We suggest you do this part in pairs.
Copy a working program from the lecture notes
and deliberately make some mistakes. Notice
what errors XCode gives you so that when you see these errors in future
you know how to deal with them. When you make a deliberate mistake,
be sure to remember what it is!
Suggestions:
Miss out stuff:
A sem-colon.
A bracket (both types).
A quote.
An equals sign;
The parentheses after main
Use the wrong type of brackets.
Use the wrong type of quote.
Use a variable you haven't declared.
Just type in some rubbish!
The aim is to make it easier to work out what has gone wrong when you
make some accidental mistakes for real. Try to finish this by the end
of the first hour of the lab class.
You can copy-and-paste code from the on-line lecture notes
for this part, but not for the assignments below.
Assignments
Write a program to demonstrate the mathematical identity:
log(x*y/z) = log(x) + log(y) - log(z)
Be sure to include a test at the end to demonstrate
that it worked (i.e. print out the difference between the
two "identical" expressions).
Start a new project for the second assignment. Remember
to use the
@Exeter Physics template, not the empty one.
If there is no main.c file you have chosen the
wrong template!
Write a program to find a solution to a quadratic
equation. Choose paramaters such that the discriminant is positive,
i.e. that the solutions are real. You need only calculate one of the
roots but you must, of course, print out the value of the equation
for that root to check that the value is indeed (approximately) zero.

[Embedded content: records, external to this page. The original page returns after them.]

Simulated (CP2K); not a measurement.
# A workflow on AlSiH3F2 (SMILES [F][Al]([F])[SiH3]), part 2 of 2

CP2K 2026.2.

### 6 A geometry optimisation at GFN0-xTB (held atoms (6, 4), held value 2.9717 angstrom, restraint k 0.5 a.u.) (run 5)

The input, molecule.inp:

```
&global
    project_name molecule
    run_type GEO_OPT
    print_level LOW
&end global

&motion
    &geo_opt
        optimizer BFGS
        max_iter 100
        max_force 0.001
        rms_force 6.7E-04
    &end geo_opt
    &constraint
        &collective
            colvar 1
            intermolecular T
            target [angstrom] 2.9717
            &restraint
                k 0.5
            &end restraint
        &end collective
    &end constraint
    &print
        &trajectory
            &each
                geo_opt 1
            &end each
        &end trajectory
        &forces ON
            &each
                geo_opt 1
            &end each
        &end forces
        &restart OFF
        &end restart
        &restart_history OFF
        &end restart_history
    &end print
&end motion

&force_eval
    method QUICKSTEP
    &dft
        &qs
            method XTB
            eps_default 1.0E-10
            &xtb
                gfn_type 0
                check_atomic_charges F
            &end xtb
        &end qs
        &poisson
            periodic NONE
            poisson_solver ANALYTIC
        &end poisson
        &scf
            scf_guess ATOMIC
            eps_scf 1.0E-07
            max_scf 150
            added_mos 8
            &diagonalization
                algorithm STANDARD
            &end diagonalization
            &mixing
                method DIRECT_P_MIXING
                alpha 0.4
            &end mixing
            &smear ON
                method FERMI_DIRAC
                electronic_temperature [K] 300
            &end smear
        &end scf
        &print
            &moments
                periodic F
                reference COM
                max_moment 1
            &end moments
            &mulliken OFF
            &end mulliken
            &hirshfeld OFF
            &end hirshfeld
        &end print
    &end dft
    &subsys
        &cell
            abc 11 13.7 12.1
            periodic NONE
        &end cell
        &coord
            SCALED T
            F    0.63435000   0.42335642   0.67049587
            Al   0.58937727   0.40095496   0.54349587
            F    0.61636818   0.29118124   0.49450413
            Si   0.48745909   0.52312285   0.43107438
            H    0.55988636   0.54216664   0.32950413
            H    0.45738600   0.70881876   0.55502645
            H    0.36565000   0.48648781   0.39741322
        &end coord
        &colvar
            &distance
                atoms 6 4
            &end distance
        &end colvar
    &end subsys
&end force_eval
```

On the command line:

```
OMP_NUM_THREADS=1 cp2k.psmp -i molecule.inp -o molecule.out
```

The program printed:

The nominal time allowed for this is the second hour of the lab class
plus at least three hours of out-of-class work. This isn't a lot to do
in this time, so be sure to obey the mega-rule. See all of the points
we made at the end of the example program at the end of the lecture
and make sure your indentation is correct, which should be easy
in this case.
We are looking for a relatively small amount of
high-quality work.
Check your code is indented properly.
You should bring your printed-out programs to next week's class
for marking.
If you get stuck email your code to me as plain text (copy and
paste it into your email).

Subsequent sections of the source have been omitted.